Actually, I attempted Origins a few years back, and seem to remember stalling around the seemingly interminable section on pigeon breeding. Like all my attempts at reading the Victorian literary canon, I also struggled to cope with the endless commas. I can though heartily recommend Steven Jones’ Almost Like a Whale, his modern update of On The Origin of Species. And little beats Dawkin’s The Blind Watchmaker as a guide to the modern view of how evolution works.

Whatever you read, the essential argument is the same: natural selection is the foundation of our understanding of how the world — and our brains — came to be.

(2) Heart of Darkness, by Joseph Conrad

It took me a long time to pick up a book that would uncontroversially be called literature. Devouring science fiction, science, and history books was my youth. Literature seemed intimidating, too proper, and too sedate for my knowledge-hungry mind. Literature even looked scary, when publishers put them out in their identikit designed covers, with “classic” emblazoned on the front. Browsing a second-hand book fair as an undergraduate, my eyes fell on just such a paperback, Conrad’s Nostromo, about which I knew nothing. Apart from the fact it was the name of the cargo ship in Alien.

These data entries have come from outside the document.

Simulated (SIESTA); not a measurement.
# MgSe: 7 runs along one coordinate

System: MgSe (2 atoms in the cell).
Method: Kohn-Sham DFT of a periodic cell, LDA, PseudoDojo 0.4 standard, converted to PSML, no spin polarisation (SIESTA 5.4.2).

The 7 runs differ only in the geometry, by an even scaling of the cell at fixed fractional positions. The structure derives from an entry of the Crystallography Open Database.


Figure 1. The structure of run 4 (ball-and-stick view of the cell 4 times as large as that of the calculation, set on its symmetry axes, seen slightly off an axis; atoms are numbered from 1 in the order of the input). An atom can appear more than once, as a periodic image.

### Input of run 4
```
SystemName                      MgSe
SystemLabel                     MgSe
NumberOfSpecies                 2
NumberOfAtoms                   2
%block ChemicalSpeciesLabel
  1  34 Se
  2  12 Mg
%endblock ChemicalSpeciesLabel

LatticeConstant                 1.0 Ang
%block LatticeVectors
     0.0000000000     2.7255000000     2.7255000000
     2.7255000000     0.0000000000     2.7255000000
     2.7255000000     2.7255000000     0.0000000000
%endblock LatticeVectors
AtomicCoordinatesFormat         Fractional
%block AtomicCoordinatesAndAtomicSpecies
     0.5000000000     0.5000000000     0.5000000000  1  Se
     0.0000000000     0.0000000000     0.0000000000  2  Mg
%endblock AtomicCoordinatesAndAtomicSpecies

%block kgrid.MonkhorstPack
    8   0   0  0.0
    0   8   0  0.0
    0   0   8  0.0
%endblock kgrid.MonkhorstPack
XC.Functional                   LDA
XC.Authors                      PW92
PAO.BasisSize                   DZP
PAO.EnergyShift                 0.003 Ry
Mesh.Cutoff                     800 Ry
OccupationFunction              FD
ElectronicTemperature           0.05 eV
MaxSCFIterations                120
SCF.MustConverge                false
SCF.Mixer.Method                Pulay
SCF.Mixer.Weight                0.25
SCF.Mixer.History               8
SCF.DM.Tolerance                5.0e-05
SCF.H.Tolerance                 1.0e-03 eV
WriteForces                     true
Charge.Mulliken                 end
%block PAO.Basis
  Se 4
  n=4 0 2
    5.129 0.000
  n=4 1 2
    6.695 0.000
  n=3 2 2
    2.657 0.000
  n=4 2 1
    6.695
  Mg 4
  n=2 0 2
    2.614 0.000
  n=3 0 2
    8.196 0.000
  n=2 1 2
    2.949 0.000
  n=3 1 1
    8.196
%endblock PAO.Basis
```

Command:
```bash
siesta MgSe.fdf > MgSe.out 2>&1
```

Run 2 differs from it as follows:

But I had heard of Conrad, through my other dalliance — films. I was comfortably more film literate than literate literate. I’d even watched Eisenstein’s Battleship Potemkin by choice, on my own, just to see the classic Odessa steps sequence, wanting to know how it matched up to Brian de Palma’s tribute in The Untouchables. So I knew that Conrad’s Heart of Darkness had underpinned the chaotic whirl of Apocalypse Now.

That fact alone was enough for me to reach for that battered copy of Nostromo, and part with the pittance it cost me. And it blew me away. The sprawling plot, and the rich, dense prose; the baroque punctuation: colons keeping sentences alive long after they should have died quietly: flowing majestically when by rights they should have been struggling for breath.

From that breakthrough flowed all the writers I went on to discover, and so flowed what ability I have to write. Which is just as well, for when I did finally read Heart of Darkness a few years back I was inevitably disappointed, finding it curiously slow, full of longueurs, despite its brevity. No matter: its job was done long ago.

(3) Akira, by Katsuhiro Otomo

Possibly my favourite film. First watched, mouth agape, in a school art lesson at the age of 14, thanks to a broad-minded art teacher who’d been persuaded by a friend of mine to experience some Japanese anime and stick on this videotape for a lesson. It drew me into cyberpunk, and its recurring themes of enhanced humans, enhanced brains, and AI. Opened the door to the books of Gibson, Sterling, Stephenson and more. Little wonder then, looking back, that I was drawn to studying Cognitive Science for my degree, a mess of neuroscience and psychology and AI and philosophy of mind, or that I wound up as a computational neuroscientist, using code to understand the brain.

Or that I ended up writing a book about how the brain computes, about the gulf between what we know about how the brain works and how the neural networks of AI currently work, and about the gap between our knowledge of neurons and what it means to be human.

Only later did I learn that the film was based on the epic manga saga of the same name. And it suddenly became clear to me: how these characters were so well realised, how the animation was so beautifully drawn — and why the film made no sense as it compressed into two hours six years worth of manga comics. Later again I was finally the proud owner of the six Dark Horse volumes of the complete Akira saga, so much richer than the film. And comprehensible. But they didn’t have that pounding soundtrack, or the streaked red blur of tail lights as Kaneda’s bike tore across the screen.

(4) The Organization of Behavior, by Donald O Hebb

What, you’ve not read it? You’re in good company. I’m pretty sure almost all neuroscientists and psychologists have never read Hebb’s tome, despite having plenty of time to do so since it was published in 1949. But its influence is everywhere. For Hebb introduced two of the key ideas of neuroscience in his book, ideas that permeate my work, my book, and the work of countless others.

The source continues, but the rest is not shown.